After the vicunas were led into a small corral, we were then lead in to the community center with the entire community sitting around the perimeter of a large room; we honored guests
got chairs! A group of local musicians inmatching vests with intarsia'd vicunas sang forus.
Then, the children, dressed in traditional costumes which perhaps were Sunday best danced a story for us.
At that point there was more formal dipping of coca leaves in to various alcohols. We were offered small shot glasses of a sweet liquor. I steeled myself and sipped. I was not worried about what I was drinking, rather, the cleanliness of the hands that had washed the glass and poured the drink!
Two one year old vicunas were then chosen to be bride and groom. They were brought in to the large community room and decorated with ribbons, shaking only a LITTLE bit with fear! Then, two of us travelers including myself were chosen to be best man and maid of honor(!) for the pair. Gerald and I got to name them, then ear tags were cut; they did not seem to have too much pain with this! We all had blood smeared on our cheeks.
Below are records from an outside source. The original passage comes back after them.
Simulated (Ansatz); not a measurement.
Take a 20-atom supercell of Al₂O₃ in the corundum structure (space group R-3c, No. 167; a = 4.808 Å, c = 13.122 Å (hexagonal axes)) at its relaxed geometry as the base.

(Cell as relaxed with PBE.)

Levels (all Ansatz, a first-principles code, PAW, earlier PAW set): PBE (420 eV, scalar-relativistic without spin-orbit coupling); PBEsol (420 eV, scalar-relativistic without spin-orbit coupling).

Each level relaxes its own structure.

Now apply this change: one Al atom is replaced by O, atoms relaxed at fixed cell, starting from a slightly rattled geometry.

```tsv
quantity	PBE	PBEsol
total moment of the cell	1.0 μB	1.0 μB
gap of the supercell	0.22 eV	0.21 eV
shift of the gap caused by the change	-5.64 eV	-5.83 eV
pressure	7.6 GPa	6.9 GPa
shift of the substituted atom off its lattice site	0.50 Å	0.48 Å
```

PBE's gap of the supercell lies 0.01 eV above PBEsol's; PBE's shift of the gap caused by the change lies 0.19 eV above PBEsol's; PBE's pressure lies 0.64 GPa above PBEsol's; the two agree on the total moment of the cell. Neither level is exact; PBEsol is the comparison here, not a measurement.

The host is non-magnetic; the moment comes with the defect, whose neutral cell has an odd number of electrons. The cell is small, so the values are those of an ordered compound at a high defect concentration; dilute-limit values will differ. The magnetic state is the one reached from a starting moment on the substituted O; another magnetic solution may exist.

We then went out to watch the shearing of these two little ones. They were fearful, but did not bleat loudly and fearfully as I have heard alpacas holler while tied down for shearing.
Then, two women demonstrated skirting and removal of guard hairs from the sheared fleece.
After that, that, the women put out their wares, which were similar to those available at the roadside stands: handknits, handwovens.
I bought a beautiful scarf done interestingly in what I think is a traditional Shetland leaf pattern, in natural alpaca. Above is a photo of the knitter, who allowed me to take her photo.